One way of getting around this issue of authorship, Spahr’s work more generally tells us, is communal writing and a process of refusing an ownership of language. And yet, despite its “wtf”-factor, Response insists on two related but necessarily separate things: that a subject position is required if there is to be some form of witness or testimony, and also that “when terrible things happen they must be witnessed” (“witness: I” 1).

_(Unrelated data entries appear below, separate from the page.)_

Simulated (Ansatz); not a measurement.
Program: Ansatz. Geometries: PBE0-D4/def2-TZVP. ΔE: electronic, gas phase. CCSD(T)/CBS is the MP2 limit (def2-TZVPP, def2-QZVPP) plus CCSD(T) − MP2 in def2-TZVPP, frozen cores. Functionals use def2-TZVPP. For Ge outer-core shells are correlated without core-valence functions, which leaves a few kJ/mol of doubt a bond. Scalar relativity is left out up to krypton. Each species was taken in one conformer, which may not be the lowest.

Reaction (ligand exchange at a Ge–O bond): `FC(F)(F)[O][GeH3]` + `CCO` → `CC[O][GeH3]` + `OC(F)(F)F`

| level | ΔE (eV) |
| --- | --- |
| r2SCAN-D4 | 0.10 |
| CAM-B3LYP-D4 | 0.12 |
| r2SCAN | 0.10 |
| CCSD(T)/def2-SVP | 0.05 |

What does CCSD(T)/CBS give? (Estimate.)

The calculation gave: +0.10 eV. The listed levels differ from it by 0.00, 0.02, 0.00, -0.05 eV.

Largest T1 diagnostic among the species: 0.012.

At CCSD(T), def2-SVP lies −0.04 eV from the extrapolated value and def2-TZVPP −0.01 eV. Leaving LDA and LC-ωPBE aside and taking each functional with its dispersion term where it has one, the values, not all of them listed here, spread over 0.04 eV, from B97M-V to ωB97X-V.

It is this position that Alicia Ostriker takes in her notion of postmodern witness, which I also brought into my discussions of Levertov. Because Spahr lists Rukeyser as one of the poets who has influenced her in my e-mail interview with her, applying Ostriker’s concept of the postmodern witness is especially fitting as Rukeyser’s poetics of feminist witness is crucial to Ostriker’s theory. And yet, Spahr and Ostriker meet only halfway in their views on postmodern witness. They both agree that “for each time and place there may be appropriately new forms of response to the illness whose two feverish sides are private life and public sphere” (Ostriker 35). And, they both seem to argue that a politically engaged contemporary poem (formally experimental or not) cannot be either purely written with a clearly defined speaking-self in mind, or purely opposed to conceptions of self/history/fact. Ostriker makes this much clear when she asks:

But how is resistance to be poetically organized? Obviously not by a poetics purely of the self. The poem must include history. It must contain the news. But a poetics that denies self is also useless; for without a consciousness that desires, suffers and chooses, there is no ethical or political model for the reader. (35)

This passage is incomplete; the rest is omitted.